Environment Variables, Bundler Groups, and Jekyll

Posted on The Distress Signal | web-development

Oh my. If you’re working with Jekyll and rolling your own build and deployment process, chances are you’re slowly but surely accumulating sundry plugins, gems, and build scripts. Some of these are for local development, some are for deploying your site, some are for both—but configured differently for each. How do you manage all this? Bundler groups and environment variables are here to help.

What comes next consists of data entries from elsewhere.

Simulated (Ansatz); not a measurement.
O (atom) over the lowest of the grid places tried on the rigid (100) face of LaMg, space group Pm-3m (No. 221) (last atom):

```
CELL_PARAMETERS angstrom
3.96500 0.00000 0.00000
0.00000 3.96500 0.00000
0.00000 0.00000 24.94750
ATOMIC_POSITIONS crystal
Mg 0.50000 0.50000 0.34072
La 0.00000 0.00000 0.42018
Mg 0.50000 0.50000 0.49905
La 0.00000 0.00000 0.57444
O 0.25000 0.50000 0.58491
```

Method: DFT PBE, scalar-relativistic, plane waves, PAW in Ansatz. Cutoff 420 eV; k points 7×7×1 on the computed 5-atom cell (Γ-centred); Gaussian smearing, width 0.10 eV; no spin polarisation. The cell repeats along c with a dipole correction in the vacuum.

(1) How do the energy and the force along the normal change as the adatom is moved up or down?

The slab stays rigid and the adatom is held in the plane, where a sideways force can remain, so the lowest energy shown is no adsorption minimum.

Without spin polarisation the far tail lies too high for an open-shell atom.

Let’s say you’re using something like Jekyll-Assets to manage your asset pipeline. You want it to process your Sass, concatenate and compress your Javascript and CSS, and bust cache with url digests—but you don’t want it to do all that stuff all the time. Or maybe you’re including a LiveReload script in your page to automatically refresh the browser as you develop locally—no need to have that in production. Luckily, you can tell Jekyll what to do when by setting JEKYll_ENV. It defaults to "development" and you can set it when building or serving e.g. JEKYLL_ENV=production jekyll build. Most plugins like Jekyll-Assets will look for the variable and act accordingly—only compressing and digesting in production, etc. The variable is also available in your templates at jekyll.environment so you can include and exclude things as appropriate.

{% raw %}
{% unless jekyll.environment == 'production' %}
<script type="text/javascript" src="http://localhost:35729/livereload.js"></script>
{% endunless %}
{% endraw %}

When it comes to managing your site’s dependencies for a given environment, Bundler’s groups can help out. Organize your Gemfile into the approprate groups to make sure you’re loading the right gems when you need them.

source 'https://rubygems.org'

gem 'github-pages'
gem 'jekyll-paginate'

group :development do
  gem 'guard'
  gem 'guard-livereload'
end

group :production do
  gem 'rake'
  gem 'uglifier'
end

This is especially helpful when using something like a continuous integration service to build and deploy your site. By passing in the --without development flag as a bundler argument you can leave those gems behind and not bother loading them onto the build server since you don’t need them.